Al Jazeera -- one of the best cable news networks in the world -- has always had a tough time here in the U.S. It's been derided as a "terror network" and propaganda organ. It's been denounced by publicity-seeking politicians for airing messages from Al Qaeda. Its reporters have been imprisoned in the Guantanamo gulag for years before being released after having never been tried or convicted of any terrorist ties. Others have been targeted by U.S. forces in both Afghanistan and Iraq, shot at, had missiles fired at them, and even killed.

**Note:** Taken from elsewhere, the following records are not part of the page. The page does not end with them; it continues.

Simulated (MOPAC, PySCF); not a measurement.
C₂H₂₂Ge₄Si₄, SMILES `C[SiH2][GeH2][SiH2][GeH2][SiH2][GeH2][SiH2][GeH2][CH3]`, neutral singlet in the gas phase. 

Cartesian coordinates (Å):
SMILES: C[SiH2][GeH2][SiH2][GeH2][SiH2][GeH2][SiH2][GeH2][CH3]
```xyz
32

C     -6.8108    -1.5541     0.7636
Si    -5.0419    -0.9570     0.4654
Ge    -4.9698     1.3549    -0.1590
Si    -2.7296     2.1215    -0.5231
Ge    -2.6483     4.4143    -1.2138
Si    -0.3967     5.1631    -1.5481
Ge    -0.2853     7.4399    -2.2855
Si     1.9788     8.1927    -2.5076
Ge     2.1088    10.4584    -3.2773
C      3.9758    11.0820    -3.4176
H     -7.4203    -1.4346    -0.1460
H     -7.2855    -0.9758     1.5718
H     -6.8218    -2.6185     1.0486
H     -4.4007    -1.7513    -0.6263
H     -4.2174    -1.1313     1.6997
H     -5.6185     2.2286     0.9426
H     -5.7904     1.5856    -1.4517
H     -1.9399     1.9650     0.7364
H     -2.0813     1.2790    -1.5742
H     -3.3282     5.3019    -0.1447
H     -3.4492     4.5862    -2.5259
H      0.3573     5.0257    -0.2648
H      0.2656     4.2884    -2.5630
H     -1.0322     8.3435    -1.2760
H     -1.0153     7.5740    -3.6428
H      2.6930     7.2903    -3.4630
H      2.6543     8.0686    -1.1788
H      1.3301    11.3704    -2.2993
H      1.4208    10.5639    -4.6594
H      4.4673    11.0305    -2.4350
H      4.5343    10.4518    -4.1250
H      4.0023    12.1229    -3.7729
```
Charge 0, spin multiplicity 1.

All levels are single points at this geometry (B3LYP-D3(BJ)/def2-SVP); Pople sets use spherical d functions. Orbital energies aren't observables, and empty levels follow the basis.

As a result -- despite longstanding lobbying and advertising campaigns by Al Jazeera -- most major cable and satellite television networks in the U.S. have refused to offer its English-language service to their audiences ever since its inception six years ago. Instead, it's clearly been blacklisted and made almost impossible to find on America's airwaves.

Now, in the most American of solutions, the pan-Arab news leader has gone ahead and simply bought its seat at the media table. As Brian Stelter reported in the New York Times, "Al Jazeera... announced a deal to take over Current TV, the low-rated cable channel that was founded by Al Gore, a former vice president, and his business partners seven years ago." For the relatively small sum of $500 million dollars (at least as measured by its oil-rich owner in Qatar) Al Jaz has just purchased entree into more than 40 million cable-ready living rooms across the U.S.

Political concerns aside, some media observers have questioned whether Al Jazeera has, as Stelter phrased it, "The journalistic muscle and the money to compete head-to-head with CNN and other news channels in the United States." What a joke! The last time I checked, Sheikj Hamad bin Khalifa Al Thani, the ruler of Qatar, had more money than Allah. And really, how much "journalistic muscle" does one need to compete with CNN these days -- not to mention the braying heads of such opinionated and politicized putative "news channels" as Fox or MSNBC? Judging from their most recent efforts -- such as completely misreporting the Supreme Court decision on Obamacare, for example -- what little journalism is being practiced at outlets such as CNN and Fox these days is, shall we say, far from muscular!

Is it any wonder that "the television sets of White House officials and lawmakers were tuned to the channel during the Arab Spring?" Inquiring minds want to know, after all! Meanwhile, "ordinary" citizens like you and me had to search out a live stream on the Internet if we wanted to be informed.

And Current, which began around the same time as Al Jazeera English, is no great loss. After years of stumbling, "nobody's watching," as Eliot Spitzer, the disgraced politician and failed CNN talker who is one of Current's current program hosts, recently confessed to reporters.

Well, almost no one, Mr. Spitzer... Actually, according to the Nielsen ratings service, on a typical night last year some 42,000 people tuned in to the network's shows.

Rather than distributing its excellent already-existing English-language channel, Al Jazeera plans instead to create something brand new. Al Jazeera America will based in New York, and about two thirds of it will be originally produced domestically, with the rest coming from AJE, which already has bureaus in New York, Washington, Los Angeles, Miami and Chicago.

Will AJA focus on offering another perspective to America's abysmal domestic news sources, in the mode of Russia Today or the BBC World News, now available in 25 million U.S. homes after a recent deal with Time Warner Cable? Will it try to fill the gap in international news instead? Will it attempt to do both?

It's still way too early to tell. For now, it's enough simply to be able to say, at long last, "Welcome to America, Al Jazeera!"